On identifying with not identifying, with Phillip Lopate (plus, the Who)
In "'Howl' and Me," a terrific essay published in 2006 (gathered in Portrait Inside My Head) about his complicated attitudes toward Allen Ginsberg's epic poem, Lopate describes a feeling that I've often had myself: the deep reluctance to label oneself a member of "a generation." He wrote, "'Howl' proffered one more temptation which I resisted mightily, and which was contained in the words 'my generation'," adding, "This may not be the proper occasion to explore what lies behind my distrust of that (to my mind) smug, self-mythologizing notion. Oh, what the hell."
To quote Ben Hecht: "It is, as I have long suspected, very difficult for a writer to write about anybody but himself." Certainly true for me. In any case, I find the words "my generation" presumptuous; I don’t feel it's my right to generalize for all those who happened to be born during the same decade as myself. Or perhaps it isn't humility but vanity that won't allow me to speak of myself in any but idiosyncratic terms, resisting sociological categories that would place me in a collective epoch.
My college students and younger nieces and nephews often stare at me suspiciously when I confess to not knowing, or anyway needing to regularly remind myself, which so-called generation I'm a member of. Like Lopate, I've long resisted the label, irked at being "defined" by what the pop media or sociologists have determined are the key aspects of the massive group of people who happened to have born around the time I was, as if our exposure to the same media, news events, and cultural Zeitgeists was a strong-enough glue to bind us together as a tribe with lifetime membership. (I've long been an proponent of the "age is just a number" bromide, anyway.) When my students attempt to amiably pigeonhole me given my age, I smile and roll my eyes at the parlor game—go ahead, if it works for you. Joyce Carol Oates remarked that the essay "is not place- or -time-bound," that it "survives the occasion of its original composition." In a funny way, I've always thought about myself similarly. I'm struck every semester by how consistently my twenty-something students explore in their essays more or less the same core issues—family politics, friendship, childhood, ill-fitting personae—that my students have always explored, over the course of the decades I've spent teaching. Though I encourage them to avoid clichés, I find myself myself muttering, the more things change....

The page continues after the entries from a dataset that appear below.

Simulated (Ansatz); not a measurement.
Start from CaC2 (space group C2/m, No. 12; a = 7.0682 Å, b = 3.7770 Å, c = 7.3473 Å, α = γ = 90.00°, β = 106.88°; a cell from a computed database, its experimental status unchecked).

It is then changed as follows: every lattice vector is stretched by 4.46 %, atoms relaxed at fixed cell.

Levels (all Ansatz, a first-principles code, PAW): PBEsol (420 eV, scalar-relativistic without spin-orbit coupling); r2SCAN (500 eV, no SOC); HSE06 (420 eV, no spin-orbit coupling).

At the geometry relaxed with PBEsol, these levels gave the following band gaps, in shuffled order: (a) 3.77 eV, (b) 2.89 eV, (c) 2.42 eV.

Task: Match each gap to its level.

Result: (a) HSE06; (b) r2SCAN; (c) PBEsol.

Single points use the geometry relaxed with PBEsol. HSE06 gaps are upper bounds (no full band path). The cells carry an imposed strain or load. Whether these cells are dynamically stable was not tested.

I recognize that I'm likely in the minority about all of this, in denial that the decade in which I was born is indeed a kind of birthmark that I don't (choose to) see, and wouldn't to be able to rub off if I wanted to. If so, I have Lopate in my corner, which I'll take gladly. As a self-taught essayist (and, for that matter, teacher of essays), I'll be forever in Lopate's debt for his guidance from afar. His wonderful Art of the Personal Essay anthology is a kind of literary travelogue that I've hold closely to for decades as I've visited the many countries of the essay, places I first stumbled through as an awed, ignorant, and innocent tourist. It's dog-eared. At one point in "'Howl' and Me" Lopate remarks that he has spent his life "striving for skepticism and stoicism." That's another way I identify with him, and it's nice to have his essays around as reminders that there are others like me, and, maybe, you.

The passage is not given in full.